There are three distinct modules to Daddies Don‘t Cry. A conversation, a dance and a monologue. One of them is fascinating and beautiful and is sandwiched between two monotone performances that doesn’t do anyone involved any justice. When entering The Loft an impressive stage is there to greet you. It looks like a massive piece of shattered glass, an apt metaphor for the life of the child on which the performance centres. The set ends up being the highlight of the play, and even then felt underused.
According to the director the object of the show is to spark conversation about the effects of divorce on estranged parents and each module in some way demonstrates this. Strangely the mother is denied a voice, only being portrayed in an argument with the father and not getting a monologue like he does.

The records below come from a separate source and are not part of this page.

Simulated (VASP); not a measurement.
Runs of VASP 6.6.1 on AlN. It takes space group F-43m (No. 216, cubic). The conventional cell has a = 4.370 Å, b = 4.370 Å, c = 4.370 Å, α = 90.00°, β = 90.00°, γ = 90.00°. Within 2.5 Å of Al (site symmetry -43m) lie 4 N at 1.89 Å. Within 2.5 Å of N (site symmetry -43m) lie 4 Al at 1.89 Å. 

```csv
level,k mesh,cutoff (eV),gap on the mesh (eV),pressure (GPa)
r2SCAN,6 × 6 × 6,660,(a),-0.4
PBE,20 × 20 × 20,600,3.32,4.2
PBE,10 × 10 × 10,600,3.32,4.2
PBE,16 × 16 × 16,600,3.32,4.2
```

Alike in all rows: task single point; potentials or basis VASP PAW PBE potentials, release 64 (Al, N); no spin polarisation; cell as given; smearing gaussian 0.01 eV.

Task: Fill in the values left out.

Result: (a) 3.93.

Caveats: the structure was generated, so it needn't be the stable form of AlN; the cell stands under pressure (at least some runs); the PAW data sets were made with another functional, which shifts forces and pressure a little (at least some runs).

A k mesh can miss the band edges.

People can be at their worst when divorcing and it would have taken extraordinary charm from the actors to be likable with the stories the play provides them with. They just aren‘t up to it. Worst of all, they were directed to keep a very level tempo and energy throughout the play. Its not often it is right to compliment a play on its brevity, this time it is.
The jewel of the play was the dance performed in the middle of the show. Unlike the straight play scenes it was creative and engaging. It should have been made even more central, or been allowed to end the play, in order to leave with the audience on a high note. That being said the subject matter lends itself to great drama and if the actors were to take their cue from the passion of the dancer, this might turn into a great piece.